The 77-year-old Swedish filmmaker Jan Troell had his Hollywood moment in the 1970s, when his 1971 family saga The Emigrants was nominated for four Academy Awards, including one for Best Picture, a rare feat for a foreign-language movie. Its follow-up, The New Land, had to settle for a nomination for Best Foreign Film. Troell would end up burning off his good name in Hollywood by making two American films, the misconceived Zandy's Bride and the full-scale train wreck Hurricane; his movies haven't been especially well distributed in this country since, and neither The Emigrants nor The New Land nor his balloon-expedition film The Flight of the Eagle (which was nominated for Best Foreign Film in 1983) are available here on DVD. Troell's new picture Everlasting Moments probably won't do much to raise his profile in this country. It's stuck with a title that sounds like a Hallmark card, and that and the fact that it's another period family drama, set in the Swedish countryside in the early years of the twentieth century, will probably help to stigmatize it as something worthy and stone boring. (I've already heard one publicity flack--for a different movie, of course-- helpfully warn a critic on his way to a press screening that he should prepare to be bored stupid.) It's actually a terrific movie, a two hour-ten minute epic that takes its time but never feels dull.
The story of the marriage of Maria (Maria Heiskanen) and Siggi (Mikael Persbrandt) doesn't lack for incidents, and Troell doesn't beat them into a neat plotline; the marriage, with all its ups and downs and shifting emotions and divided loyalties, is the movie's story. The title, which specifically refers to Maria's passion for expressing herself through the still-new art of photography, is an apt one for the movie itself. Troell has achieved a level of such mastery that he can convey a rich texture of unresolved, multiple meanings out of his characters' hair and skin tones. He doesn't dazzle the viewer with self-conscious flash or hollow "artistry"; he simply invests his images with such emotional intelligence and shapes them so perfectly that they effortlessly take up permanent residence in your imagination. Troell has always had a gift for photographing the flesh of his performers in a way that gives his movies a warm erotic hum. In his earlier films, you could share the heroes' and heroines' sensual embrace of sweet human contact, and you could also feel the cruel chill that sank into their bones when it was withdrawn. Mikael Persbrandt's Siggi bullish laborer Siggi is a solid slab of muscle with a face that's both handsome and closed-off, though it lightens up when he gets to forget his problems and lose himself in childish play. It's the face of a thick lout, but it comes with the body of a satyr. The daughter who narrates the movie says at the end that she still doesn't understand why her parents stayed together, but Troell uses a single scene of Maria washing him by lamp light to make it clear how much the two of them are joined together by a carnal bond. Everlasting Moments is partly about the satisfaction of that kind of union; it's also partly about how the whole marriage can feel like a hellish mistake in the moments between bedroom dates, which must be getting farther and farther apart as the house fills to the rafters with kids.

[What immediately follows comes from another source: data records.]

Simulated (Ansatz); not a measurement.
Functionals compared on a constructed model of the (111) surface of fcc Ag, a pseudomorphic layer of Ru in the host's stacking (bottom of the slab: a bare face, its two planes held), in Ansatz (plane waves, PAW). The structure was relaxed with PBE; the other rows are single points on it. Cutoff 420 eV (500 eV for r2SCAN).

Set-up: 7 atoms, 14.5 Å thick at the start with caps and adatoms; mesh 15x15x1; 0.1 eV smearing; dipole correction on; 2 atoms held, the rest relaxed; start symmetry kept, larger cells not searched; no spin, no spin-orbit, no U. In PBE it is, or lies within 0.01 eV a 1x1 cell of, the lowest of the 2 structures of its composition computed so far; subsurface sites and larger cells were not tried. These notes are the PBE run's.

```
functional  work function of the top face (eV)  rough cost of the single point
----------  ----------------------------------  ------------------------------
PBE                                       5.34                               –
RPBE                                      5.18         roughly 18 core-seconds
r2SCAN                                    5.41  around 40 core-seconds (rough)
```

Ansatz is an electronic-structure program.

Everlasting Moments is based on a true family story; the movie grew out of interviews that Troell's wife, Agneta Ulfsäter-Troell, began conducting in 1986 with Maja Larsson, a cousin of hers who was Maria and Siggi's daughter. This is a woman's picture in the sense of its point of view and sensibility, an argument for the quiet heroism of a gifted woman who may have sacrificed her best chances for happiness and creative fulfillment to keep her family together. Maria is best able to stand up to her husband--who doesn't like her taking pictures and turns violent when he picks up on signals that she's formed a (chaste) romantic attraction to a married photographer (Jesper Christensen) who's encouraged her in her craft--when she's using her gift for practical purposes, earning money by taking Christmas photos of her neighbors. (Of course, the chance that she could support herself without his help doesn't do much to mollify him.) At his most affable, Siggi entertains the children by breaking out the accordian and flexing his tattoo; his physicality is the only way he can connect even with his kids, and his size turns scary when he's drunken and pissed off. One's admiration of this movie only grows if you imagine how easily an American hack could have turned it into a hot mess of cliches about feminine self-expression trampled underfoot by clumsy male rage; it could have been Lifetimey as all the bedamned. Troell turns Oprah's Book Club material into something both earthy and almost unearthly.